Twelve days later, they notified her that the inspectors had examined the location and issued a decree to the public company Vo-Ka Snaga to remove the pile of waste.
Another two weeks later, the tracking device indeed emitted a signal when it moved towards Ljubljansko barje, a marsh region on the outskirts of town, but Oštro shortly lost connection. From the geolocation data, journalists concluded that the tyre most probably arrived at the waste collection centre in Barje. Its project manager Jože Gregorič told Oštro that used tyres are stored until Get inženiring company, a waste buyer, picks it up.
Last autumn, Oštro took the second tyre directly to a Get inženiring facility in Kresnice near Litija municipality. It remained there but by the time of publication the signal was lost.
The company’s CEO Roman Koprivnikar said that the tyre, depending on its state, could either be processed on the day of collection, or it can wait in the collection centre for up to six months. If it is still usable enough, it is separated from the others and exported, for the most part to Africa and Latin America. The rest are handed over to the transferee, the Slopak company, which then transports them to the incineration unit of the cement factory Salonit Anhovo, to cement producers abroad or to the Croatian company Gumiimpex GRP for recycling.
According to the Ministry of environment and spatial planning’s data, more than 21,800 tons of used tyres were processed in 2020. Most of that, 65%, was used as fuel in cement plants, while the rest was sent to be recycled. Almost the whole bulk was recycled abroad.
Because of the environmental threat of burning tyres, Slovenia had already been on the radar of the Court of the European Union. Namely, the state failed to resolve the issue of environmental pollution after two fires broke out in the used tyres’ landfill in Lovrenc on Dravsko polje in 2008.
The area’s restoration at a cost of nine million euros was the responsibility of the Maribor-based company Surovina. It had finished restoring the space at the end of last summer, 13 years after the fire. The company had to remove 68 thousand used tyres and other illegally discarded waste.
Dismantling electronic waste
According to the environmental agency's data, in 2020 waste collectors collected a little more than 14,400 tons of electric and electronic equipment. By weight, large appliances, such as dishwashers and washing machines, represented the largest share followed by small appliances, such as vacuum cleaners and microwaves, and larger devices, such as television sets and computer monitors.

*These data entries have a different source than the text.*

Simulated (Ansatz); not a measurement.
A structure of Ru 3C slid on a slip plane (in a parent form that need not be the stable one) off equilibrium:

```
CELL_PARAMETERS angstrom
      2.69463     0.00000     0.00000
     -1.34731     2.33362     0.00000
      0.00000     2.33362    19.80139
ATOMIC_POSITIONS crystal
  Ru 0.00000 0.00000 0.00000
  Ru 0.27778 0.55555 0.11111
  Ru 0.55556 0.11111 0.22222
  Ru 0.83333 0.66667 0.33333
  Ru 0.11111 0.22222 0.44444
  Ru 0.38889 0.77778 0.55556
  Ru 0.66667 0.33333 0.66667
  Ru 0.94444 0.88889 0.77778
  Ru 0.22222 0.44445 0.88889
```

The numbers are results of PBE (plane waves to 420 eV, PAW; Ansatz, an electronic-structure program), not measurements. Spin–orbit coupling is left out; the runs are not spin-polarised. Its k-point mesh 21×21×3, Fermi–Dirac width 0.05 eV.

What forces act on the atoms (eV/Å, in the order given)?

Among them was an old TV set that Oštro equipped with a tracking device and left at a Surovina collection centre in Žalec. Less than two weeks later, the tracker reported a new location at Surovina’s unit in Maribor, which is authorised to process several types of waste, among them televisions.
The company explained that electronic waste from all their collection centres is gathered in their Maribor unit. There, the employees disassemble electronic waste and then send the suitable parts to their contract partners for further processing.
Oštro also disposed of an old vacuum cleaner at the TSD company in Maribor where they collect and purchase discarded raw materials. Seven months later the vacuum cleaner is still there. Jani Goričanec from TSD told Oštro that they have not yet decided on whether it was suitable for reuse or not.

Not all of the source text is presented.